Day By Day© by Chris Muir.

Saturday, June 24, 2006

If you have not revisted it...

...for a few years, I remand you to


Alexander Solzhenitsyn
at Harvard Class Day Afternoon Exercises,
Thursday, June 8, 1978


Because instant and credible information has to be given, it becomes necessary to resort to guesswork, rumors and suppositions to fill in the voids, and none of them will ever be rectified, they will stay on in the readers' memory. How many hasty, immature, superficial and misleading judgments are expressed every day, confusing readers, without any verification. The press can both simulate public opinion and miseducate it. Thus we may see terrorists heroized, or secret matters, pertaining to one's nation's defense, publicly revealed, or we may witness shameless intrusion on the privacy of well-known people under the slogan: "everyone is entitled to know everything." But this is a false slogan, characteristic of a false era: people also have the right not to know, and it is a much more valuable one. The right not to have their divine souls stuffed with gossip, nonsense, vain talk. A person who works and leads a meaningful life does not need this excessive burdening flow of information.

1 Comments:

At Wed Jun 28, 04:19:00 PM, Blogger J C said...
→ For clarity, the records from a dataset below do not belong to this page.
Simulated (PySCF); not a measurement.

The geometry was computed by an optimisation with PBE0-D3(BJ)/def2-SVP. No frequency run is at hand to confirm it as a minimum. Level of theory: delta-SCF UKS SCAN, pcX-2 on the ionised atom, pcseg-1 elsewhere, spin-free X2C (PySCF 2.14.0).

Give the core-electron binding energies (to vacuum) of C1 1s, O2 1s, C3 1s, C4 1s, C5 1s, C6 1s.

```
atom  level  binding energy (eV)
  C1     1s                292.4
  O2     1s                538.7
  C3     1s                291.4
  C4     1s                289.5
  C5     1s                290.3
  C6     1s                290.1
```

I went to Modesto Junior College on the GI bill in 1970 and, in speech class, I wrote and gave a speech that said basically what you say here. My line was, "There is too much news floating around and a person shouldn't feel compelled to listen to or read all or any of it." I about got whipped by most of the students in the class. They accused me of wanting to keep people in the dark and said I was un-American but my instructor, although he, too, disagreed with me, gave me a good grade on the speech and presentation.